MARTIN SHORT: FAME BECOMES ME by Short, Daniel Goldfarb, Scott Wittman and Marc Shaiman, directed by Wittman (Mirvish/Base Entertainment). Runs to July 2. $30-$99. 416-872-1212. See Continuing, page 97. Rating: NN Rating: NN
If Martin Short: Fame Becomes Me were a satiric musical revue at a modest cocktail lounge, it wouldn't be bad. If it were an hour-long TV variety special (good idea, actually), it'd be hit-and-miss - but, hey, it'd be free, and you could channel surf during the boring parts. But as a two-and-a-half-hour, Broadway-bound show with a top ticket price of $99, it's disappointing.
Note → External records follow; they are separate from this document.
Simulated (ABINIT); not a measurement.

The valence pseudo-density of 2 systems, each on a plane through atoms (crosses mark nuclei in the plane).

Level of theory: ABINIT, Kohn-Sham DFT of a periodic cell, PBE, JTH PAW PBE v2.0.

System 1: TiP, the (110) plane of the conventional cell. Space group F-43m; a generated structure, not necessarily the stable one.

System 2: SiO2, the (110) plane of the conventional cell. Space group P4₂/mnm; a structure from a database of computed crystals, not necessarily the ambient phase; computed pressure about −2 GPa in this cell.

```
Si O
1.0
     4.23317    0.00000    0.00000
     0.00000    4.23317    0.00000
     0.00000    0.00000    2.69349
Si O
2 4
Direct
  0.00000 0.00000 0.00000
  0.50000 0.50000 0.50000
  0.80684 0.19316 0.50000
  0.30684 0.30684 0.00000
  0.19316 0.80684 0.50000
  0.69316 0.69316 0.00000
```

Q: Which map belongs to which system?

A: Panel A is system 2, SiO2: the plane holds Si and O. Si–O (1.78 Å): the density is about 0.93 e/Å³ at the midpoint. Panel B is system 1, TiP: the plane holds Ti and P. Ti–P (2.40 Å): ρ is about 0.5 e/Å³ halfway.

Too bad, because it's hard to not like Short himself, the impish, ageless clown from SCTV, the Father Of The Bride films and numerous Broadway successes. With his hard-boiled-egg cheekbones, impeccable timing (really, we're talking about to the nano-second) and gift for song and impersonation, he's a born entertainer. You can tell he loves the business and wants to share that love with us.
The show opens with a retro number with guests discussing "a party with Marty," after which Short reminisces about his gather-round-the-piano holiday bashes in L.A. He wants to let us in on some of those inspired moments. Sounds good! Bring it on!
But soon we're bombarded with premises for other shows, among them a postmodern critique of tacky one-person plays, a send-up of the Broadway musical and (least successful) a fictionalized version of Short's life.
The result, especially in the rambling and mostly unfunny first act, feels like an awkward mix of Forbidden Broadway and a bad autobiographical Fringe show.
A send-up of religious musicals hits its dayglo mark. A recreation of the baby singing scene from The Band Wagon, all about "big titties," doesn't. And let's not even mention a repeated bit about an Upper East Side theatregoer and her black maid.
It's in the second act that things get cooking. When Short dons mock-celebrity-interviewer Jiminy Glick's fat suit to chat up a member of the audience, he's deliriously over the top.
And there's lots of cleverness in a number mocking the tradition of musicals giving a "big black lady" a show-stopping number, mimicked after Dreamgirls' And I'm Telling You.
The show's set to open in New York in a couple of months, which is appropriate. Only a theatre-fanatic audience will get all the references, which range from Stephen Sondheim to Michael Bennett.
But some major editing will have to occur unless the backers really want a - sorry, folks - Short run.